What are some of the strategies for overcoming distractions while we are worshiping God? Worship demands our involvement. Worship that pleases God is not only based on truth, but must engage the heart, mind, and spirit of the worshiper (John 4:23-34). Warren Wiersbe was right when he wrote, “Worship is the believer’s response with all that he is — mind, emotions, will, and body — to all that God is and says and does.”
However, distractions do occur during worship services. Some are external from those around us. A baby cries. A cell phone rings. A book is dropped. Someone sneezes. Children are playing with games. People parade in and out of the auditorium going to the bathroom, nursery, or to get a drink of water. There are countless disturbances that are beyond our control. The key is not to become diverted by the distractions but to stay focused on God. We are present to “worship the Lord in the beauty of holiness” (Psalm 29:2).
Unfortunately, those leading us in worship may inadvertently say or do something that is distracting. The song leader pitches the song incorrectly. The one leading prayer uses poor grammar. The person presiding at the Lord’s Supper makes some comments that seem ill-suited to the occasion. The preacher’s PowerPoint presentation is not very professional, or he becomes sidetracked and rambles on and on and on.
While those presiding in the service should be prepared to give their best, we must remember that our purpose is not to critique the worship service and those leading it, but to worship God. Be charitable. People make mistakes. Worship takes effort, requires focus, and demands mental discipline. Most of all, worship calls for dedication to the object of our worship — God Almighty.
Here are a few simple suggestions to aid in managing distractions when we come to worship.
- Be prepared. Mental, physical, and emotional preparation prior to arriving at the building may be helpful. Avoid being rushed. Don’t watch TV. Minimize or eliminate looking at social media. Stream hymns while you are getting ready and driving to the assembly place. Be happy. Imbibe the spirit of the psalmist who said, “I was glad when they said to me, ‘Let us go into the house of the Lord’” (Psalm 122:1).

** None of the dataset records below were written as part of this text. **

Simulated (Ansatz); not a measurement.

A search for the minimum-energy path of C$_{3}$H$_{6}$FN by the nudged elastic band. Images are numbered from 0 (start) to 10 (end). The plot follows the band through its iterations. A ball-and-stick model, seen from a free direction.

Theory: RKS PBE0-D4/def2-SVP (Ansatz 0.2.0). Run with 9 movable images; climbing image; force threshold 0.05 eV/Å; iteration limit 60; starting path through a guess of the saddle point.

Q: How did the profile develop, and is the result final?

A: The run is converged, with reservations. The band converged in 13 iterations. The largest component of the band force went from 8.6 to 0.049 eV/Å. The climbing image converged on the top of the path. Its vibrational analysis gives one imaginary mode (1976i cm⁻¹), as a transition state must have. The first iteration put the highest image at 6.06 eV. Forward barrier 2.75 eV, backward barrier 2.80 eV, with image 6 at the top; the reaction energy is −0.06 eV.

- Come to participate. Don’t come to get but to give. Don’t wait for your spirit to be moved by others, but move your spirit to offer God praise, glory, and honor. As Warren Hamby expressed it, “Worship isolated from involvement is a bland and meaningless exercise.” The more fervent and focused your involvement in worship the less distractions will affect you.
- Position yourself in the assembly to avoid distractions. Some people are more easily distracted than others. Maybe sitting in a different pew or section of the auditorium will help. Possibly moving closer to the front or sitting in the middle. Know yourself and find a place where you can comfortably focus on worshiping God.
- Sing and make melody in your heart (Ephesians 5:19). Think about the words. What you are saying to God, others, and to yourself? Familiar songs sang from memory can sometimes lose their meaning. Refocus and remember you are praising God and offering edification to worshipers.
- Pray along with the leader. Bow your head. Close your eyes. Make his prayer your own. Listen closely enough and think seriously enough that you can say “Amen” to the prayer.
- Be reflective during the communion service. Think about Jesus. Read scripture while the elements are being passed. Alternate weeks between the four gospels. It will help you focus on the meaning of the service.
- Be active during the sermon. Open your Bible. Read along with the preacher. Take notes. Apply the lesson to yourself. When appropriate, don’t be afraid to say, “Amen.”
You and I need worship. “I need to worship because without it I can forget that I have a big God beside me and live in fear,” confessed John Ortberg. “I need to worship because without it I can forget His calling and begin to live in a spirit of self-preoccupation. I need to worship because without it I lose a sense of wonder and gratitude and plod through life with blinders on. I need worship because my natural tendency is toward self-reliance and stubborn independence.”
Finally, distractions can be minimized when we worship in view of eternity. A. W. Tozer warned, “I can safely say, on the authority of all that is revealed in the Word of God, that any man or woman on this earth who is bored and turned off by worship is not ready for heaven.”